Description

Archaeological Synchronism.

Description

Estimation of unknown historical or archaeological dates subject to relationships with other relative dates and absolute constraints, derived as marginal densities from the full joint conditional, using a two-stage Gibbs sampler with consistent batch means to assess convergence. Features reporting on Monte Carlo standard errors, as well as tools for rule-based estimation of dates of production and use of artifact types, aligning and checking relative sequences, and evaluating the impact of the omission of relative/absolute events upon one another.

README.md

cran.r-project.org

eratosthenes: Archaeological Synchronism

The R package eratosthenes aims to provide a coherent foundation for archaeological chronology-building by incorporating, computationally, all relevant sources of information on uncertain archaeological or historical dates. Archaeological dates are often subject to relational conditions (via seriation or stratigraphic relationships) and absolute constraints (such as radiocarbon dates, datable artifacts, or other known historical events, as termini post or ante quos), which prompt the use of a joint conditional probability density to convey those relationships. The date of any one event can then be marginalized from that full, joint conditional distribution, which is achieved using a two-stage Gibbs sampler to draw estimates uniformly between potential earliest and latest bounds. Ancillary functions include checking for discrepancies in sequences of events and constraining optimal seriations to known sequences.

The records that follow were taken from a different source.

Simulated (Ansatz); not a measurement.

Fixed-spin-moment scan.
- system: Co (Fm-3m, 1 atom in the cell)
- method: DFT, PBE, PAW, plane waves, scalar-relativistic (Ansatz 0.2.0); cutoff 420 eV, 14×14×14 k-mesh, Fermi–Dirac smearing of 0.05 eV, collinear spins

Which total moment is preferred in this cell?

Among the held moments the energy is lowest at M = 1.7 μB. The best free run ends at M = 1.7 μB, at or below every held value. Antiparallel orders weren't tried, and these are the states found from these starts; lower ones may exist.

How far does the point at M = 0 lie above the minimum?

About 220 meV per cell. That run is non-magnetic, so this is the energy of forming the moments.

While software exists for calibrating and conditioning radiocarbon dates upon relative constraints, such as BCal (Buck, Christen, and James 1999) and OxCal (Bronk Ramsey 2009), the aim of eratosthenes is to extend the application of probability theory more generally to dating all archaeological phenomena, especially the production dates of artifact types. The method of sampling employed in eratosthenes involves a two-step process, which entails first performing iterative routines of Gibbs sampling to determine the initial value for the main sampler, which uses consistent batch means (CBM) and Monte Carlo standard errors (MCSE) to determine convergence (Flegal, Haran, and Jones 2008). Furthermore, eratosthenes provides tools for analyzing the impact of events on each other with the conditional structure stipulated by the investigator, by implementing a jackknife-style estimator of squared displacement (how much the date of one event shifts when another is omitted, squared). Rcpp is required for faster Gibbs sampling.

The package is named after Eratosthenes of Cyrene, author of the Chronographiai.

Installation

To obtain the current development version of eratosthenes from GitHub, install the package in the R command line with devtools:

library(devtools)
install_github("scollinselliott/eratosthenes", dependencies = TRUE, build_vignettes = TRUE)

Usage

The following comments are intended as a general introduction. See vignettes for more information on package functionality.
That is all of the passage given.